Yesterday was a good day for all those who care about justice, and an object lesson for the U.S. Senate. The California state Commission on Judicial Appointments unanimously voted to confirm Berkeley law professor Goodwin Liu as an Associate Justice of the California Supreme Court.

It is gratifying that an individual of soon-to-be Justice Liu’s legal talent, insight, and wisdom will be on this important and influential court. Having had the great good fortune to work with him during his service on the National Women’s Law Center’s Board of Directors, I know him to be a person of the highest integrity and fairness, who is deeply committed to public service. The Center has benefitted from his extraordinary legal mind and analytical skills more times than I can count. Although we will miss him sorely as a Board member, we are more than consoled by the fact that he will bring his exceptional talents to one of the most respected state high courts in the country, whose decisions have been looked to by other courts nationwide.

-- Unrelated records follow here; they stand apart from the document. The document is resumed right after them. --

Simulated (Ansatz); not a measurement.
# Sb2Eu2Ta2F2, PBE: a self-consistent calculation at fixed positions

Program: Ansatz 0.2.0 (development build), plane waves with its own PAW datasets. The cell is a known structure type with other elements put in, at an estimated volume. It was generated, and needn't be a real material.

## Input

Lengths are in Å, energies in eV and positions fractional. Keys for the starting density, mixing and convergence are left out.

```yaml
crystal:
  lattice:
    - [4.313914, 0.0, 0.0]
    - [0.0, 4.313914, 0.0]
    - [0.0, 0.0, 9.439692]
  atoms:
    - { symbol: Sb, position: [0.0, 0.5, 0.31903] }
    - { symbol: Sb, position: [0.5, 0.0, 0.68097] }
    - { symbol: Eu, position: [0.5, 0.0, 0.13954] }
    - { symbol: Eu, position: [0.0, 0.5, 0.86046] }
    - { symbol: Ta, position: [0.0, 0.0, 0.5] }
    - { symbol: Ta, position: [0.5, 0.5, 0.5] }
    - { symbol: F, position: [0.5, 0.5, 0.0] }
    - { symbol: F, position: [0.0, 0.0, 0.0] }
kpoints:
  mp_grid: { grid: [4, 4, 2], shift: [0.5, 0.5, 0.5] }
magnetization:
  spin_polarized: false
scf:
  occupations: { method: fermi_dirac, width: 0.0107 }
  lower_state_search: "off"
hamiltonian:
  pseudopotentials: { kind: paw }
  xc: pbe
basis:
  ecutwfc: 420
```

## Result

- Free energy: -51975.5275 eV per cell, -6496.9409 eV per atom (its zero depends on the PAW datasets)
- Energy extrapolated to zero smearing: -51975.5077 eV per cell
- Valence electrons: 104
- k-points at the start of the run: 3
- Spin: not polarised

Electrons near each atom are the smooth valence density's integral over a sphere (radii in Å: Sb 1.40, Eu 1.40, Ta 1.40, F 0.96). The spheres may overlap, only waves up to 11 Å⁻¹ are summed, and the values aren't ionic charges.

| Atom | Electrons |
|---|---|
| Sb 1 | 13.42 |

When Governor Brown nominated Goodwin Liu this July, the enthusiastic support for the nomination was immediately apparent. A month later, the California Bar Association’s Commission on Judicial Nominees Evaluation rated him “exceptionally well qualified” and observed that “Professor Liu possesses a brilliant intellect, along with exceptional gifts for research and writing which allow him to parse complex and obscure legal doctrines and present them in the form of viable and understandable concepts.” The Commission concluded that Goodwin Liu will be “an ideal addition to the Supreme Court bench because his judicious consideration of all points of view will facilitate intellectual debate and consensus building.”

Yesterday, a month and a half after Governor Brown nominated Goodwin Liu, the Commission on Judicial Appointments heard the testimony of ten witnesses in support of the nomination. Letters of support flooded the offices of the Commission on Judicial Appointments, from over 130 law professors — including former Bush Administration officials John Yoo and Richard Painter — legal organizations, members of Congress, and the public.  At the conclusion of the hearing, the Commission voted unanimously to confirm Goodwin Liu to the California Supreme Court. He will be sworn in today.

Washington, take note. California’s straightforward, expeditious process only highlights how broken the system for confirming federal judges is in the U.S. Senate today. President Obama nominated Goodwin Liu to a judicial emergency seat on the federal court of appeals in early 2009. For over two years, the nomination was delayed repeatedly by simple obstinacy on the part of a determined minority, which has been bent on unprecedented obstruction of the President’s judicial nominees in general, and that of soon-to-be Justice Liu in particular. His nomination was filibustered, and the Ninth Circuit seat remains vacant.

Although the federal judiciary will not directly benefit from the talents of this outstanding person, we can celebrate the fact that all of us will benefit from Justice Liu’s service on the influential California Supreme Court. And, if California’s confirmation process serves as an example and a wake-up call to our Senators here in Washington, we’ll all have reason to celebrate again in the name of justice.